Isobel Gamble is a Scottish immigrant who comes to the United States, specifically Salem, Massachusetts, in the early 1800's. She is a seamstress and her family is known for that and for being the relatives of an infamous woman, the first Isobel in the family who was tried as a witch. Isabel married Edward Gamble and suspects she made a mistake. He is a gambler and an addict and her introduction to married life has not been pleasant. On the trip over, he serves as the ship doctor and only a few days after they land, takes off again with the ship, leaving Isobel t make her way as she can.
She finds there is prejudice against the Scottish there but slowly she begins to settle in. She finds friends in the black family the next farm over and with other serving girls and seamstresses. She finds a job in a dress shop but the owner is cruel and claims Isobel's work as her own, making Isobel's dream of opening her own shop impossible. Isobel is slowly being pulled under when she meets Nathaniel.
Nathaniel Hathorne is from one of the town's most famous families. He feels pressure to live up to his family name and never bring disgrace to it although he disapproves of his forebears including a judge in the Salem witch trials. He and Isobel are drawn together from their first glance and eventually start an affair. When Isobel becomes pregnant, she must either get a commitment from Nathaniel or find a way to survive on her own.

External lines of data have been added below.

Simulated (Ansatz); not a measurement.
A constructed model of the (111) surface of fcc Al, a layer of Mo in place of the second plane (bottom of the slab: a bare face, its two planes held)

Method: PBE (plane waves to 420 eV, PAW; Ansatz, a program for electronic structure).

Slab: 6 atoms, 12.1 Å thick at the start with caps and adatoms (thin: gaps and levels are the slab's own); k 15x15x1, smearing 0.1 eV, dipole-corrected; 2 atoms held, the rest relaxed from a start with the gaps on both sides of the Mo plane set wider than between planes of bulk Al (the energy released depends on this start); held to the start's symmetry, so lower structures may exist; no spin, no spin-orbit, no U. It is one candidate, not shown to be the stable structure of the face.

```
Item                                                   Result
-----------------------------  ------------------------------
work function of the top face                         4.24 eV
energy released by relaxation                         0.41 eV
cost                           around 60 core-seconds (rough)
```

This is a retelling of The Scarlet Letter by Nathaniel Hawthorne. The author believes it may be possible that there was a real Hester in Hawthorne's life as the rest of his novels are based on his own life and has written a novel imaging what that relationship could have been like. Along the way, the reader learns about slavery in the North with slave catchers, about fine embroidery in a time that all clothes were sewn by hand and about the mores of Colonial America. The author is a novelist and journalist and those journalist features are demonstrated in the extensive research she has done for this novel which won many awards. Readers will be drawn into Isobel's life and wonder what they would have done in her place. This book is recommended for readers of historical, women and literary fiction.